Talk:DCache Pool installation
Automatic tarpool machine reboots
Goal
Automate reboots, reducing the manual work/coordination needed by site admins and central operators.
Items to consider:
- Sites (cron job, manual actions like firmware upgrades) need to be able to signal that a reboot needs to be performed
- Should we have only one kind of reboots? How to handle firmware upgrades that might be slower or hw service interventions?
- Central operations needs to be able to detect that a reboot is wanted.
- There should be a mechanism to only do reboots when site personnel is present (ie. office hours), machine detectable.
- It is assumed that central operations shuts down dCache etc and requests a machine reboot to be performed when it's done.
- Should this care/cater for people logged in to the machine? Ie. a site admin doing admin stuff...
- How to handle site icinga alerts etc?
Proposal
Updates to requirements
Ssh logins with public keys allowed, preferably from the world. An authorized_keys file for the dCache user will be provided.
We should require specific hosts/networks and not require access from the world.
Suggestion of changes:
- List which networks to allow access from (NDGF ipv4 and ipv6)
- Replace will be provided to will be provided by central operators
Symlink or copy the ~/config/92-dcache.conf file to /etc/security/limits.d/
This should document the actual requirement, and tarpool ansible should just verify that the requirements are fulfilled.

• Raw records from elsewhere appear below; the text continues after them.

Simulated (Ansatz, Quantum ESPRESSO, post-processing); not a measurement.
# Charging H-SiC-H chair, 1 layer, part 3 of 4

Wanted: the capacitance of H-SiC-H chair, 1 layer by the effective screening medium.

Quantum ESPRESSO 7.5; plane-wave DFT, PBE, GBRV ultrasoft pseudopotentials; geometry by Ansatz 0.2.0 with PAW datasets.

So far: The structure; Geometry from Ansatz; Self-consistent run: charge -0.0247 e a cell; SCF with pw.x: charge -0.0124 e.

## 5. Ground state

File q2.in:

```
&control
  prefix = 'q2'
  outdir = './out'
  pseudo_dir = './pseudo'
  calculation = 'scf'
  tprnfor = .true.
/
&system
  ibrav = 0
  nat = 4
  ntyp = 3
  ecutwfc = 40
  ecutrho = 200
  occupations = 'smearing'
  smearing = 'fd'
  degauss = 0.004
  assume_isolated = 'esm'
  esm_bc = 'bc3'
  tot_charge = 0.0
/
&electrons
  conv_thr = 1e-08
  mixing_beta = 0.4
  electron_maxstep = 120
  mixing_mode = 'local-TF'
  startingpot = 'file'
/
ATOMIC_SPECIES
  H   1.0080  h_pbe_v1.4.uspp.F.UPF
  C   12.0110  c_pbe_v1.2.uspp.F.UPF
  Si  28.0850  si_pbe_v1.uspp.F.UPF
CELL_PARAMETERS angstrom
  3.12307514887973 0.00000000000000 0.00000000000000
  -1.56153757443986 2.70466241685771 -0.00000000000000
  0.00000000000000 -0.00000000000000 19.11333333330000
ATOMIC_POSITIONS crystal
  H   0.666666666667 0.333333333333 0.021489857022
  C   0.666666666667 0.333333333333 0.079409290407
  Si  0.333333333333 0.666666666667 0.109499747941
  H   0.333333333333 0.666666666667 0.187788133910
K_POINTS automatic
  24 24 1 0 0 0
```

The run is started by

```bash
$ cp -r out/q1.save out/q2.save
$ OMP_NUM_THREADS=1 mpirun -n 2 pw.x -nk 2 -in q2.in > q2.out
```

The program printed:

Rationale: Some sites are using configuration management systems (ie. puppet, ansible, etc), and automatically copying files from an unprivileged user to a system dir to keep settings up2date shouldn't be a requirement.
Tape tarpools
Document handover point from site ops to tarpool ops.
Suggestion from AHM 2019-1: Site operators manage ENDIT install/upgrade and endit.conf, and communicates location of ENDIT logs to central operators.